Perhaps Zimmerman was the last holdout for humility. In sports, a room has a tone. Natitude started as an ad gimmick, dumb to some.

But it stuck because it fit players with presence such as Ian Desmond and Gio Gonzalez.

Now, the Nats’ internal sense of self is clear. Last season was just their start.

Have they gotten ahead of themselves? My job is to report, not pretend to see the future. Everything you hear in this camp bespeaks a team that thinks it’s about to start a long belligerent run and doesn’t care who knows. From the day the Nats signed reliever Rafael Soriano for $28 million, when they didn’t absolutely need him, the clear-a-path gauntlet has been thrown down.

The Nats joke openly about the comments by Jimmy Rollins that his Phillies would have won the NL East except for injuries. “J-Dub [Werth] said, ‘Well, we’d have won 120 if we’d been healthy,’ ” Zimmerman said.

Added Werth, walking past: “We were more hurt than the Phillies were last year, but we’re a deeper team. Our bench won it for us last year.”

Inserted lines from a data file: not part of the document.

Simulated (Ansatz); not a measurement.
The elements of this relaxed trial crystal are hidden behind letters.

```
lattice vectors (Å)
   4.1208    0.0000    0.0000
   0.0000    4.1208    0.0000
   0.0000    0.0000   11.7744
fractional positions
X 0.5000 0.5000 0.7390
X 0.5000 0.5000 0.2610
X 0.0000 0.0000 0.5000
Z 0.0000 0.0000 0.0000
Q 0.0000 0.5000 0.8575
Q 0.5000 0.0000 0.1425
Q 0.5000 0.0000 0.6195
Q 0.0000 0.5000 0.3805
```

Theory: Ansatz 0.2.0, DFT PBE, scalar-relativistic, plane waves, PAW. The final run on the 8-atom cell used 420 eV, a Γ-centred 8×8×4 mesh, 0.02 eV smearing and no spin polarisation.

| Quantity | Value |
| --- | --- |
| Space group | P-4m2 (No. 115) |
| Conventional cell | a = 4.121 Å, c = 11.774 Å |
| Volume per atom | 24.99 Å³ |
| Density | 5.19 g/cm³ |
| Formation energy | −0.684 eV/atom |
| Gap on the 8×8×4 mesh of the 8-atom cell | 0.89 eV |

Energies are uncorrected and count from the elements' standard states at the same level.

In the past week, the Nats sent players such as Anthony Rendon (hitting .375) and slugger Matt Skole to the minors.

When the Nats sent their B team to play the Tigers on Sunday, interesting reports filtered back. Detroit’s lineup, fresh from the World Series, had Prince Fielder, Miguel Cabrera, Torii Hunter and Victor Martinez. The Nats outslugged them, 12-10, with two homers by fourth outfielder Tyler Moore, plus a farm-hand onslaught.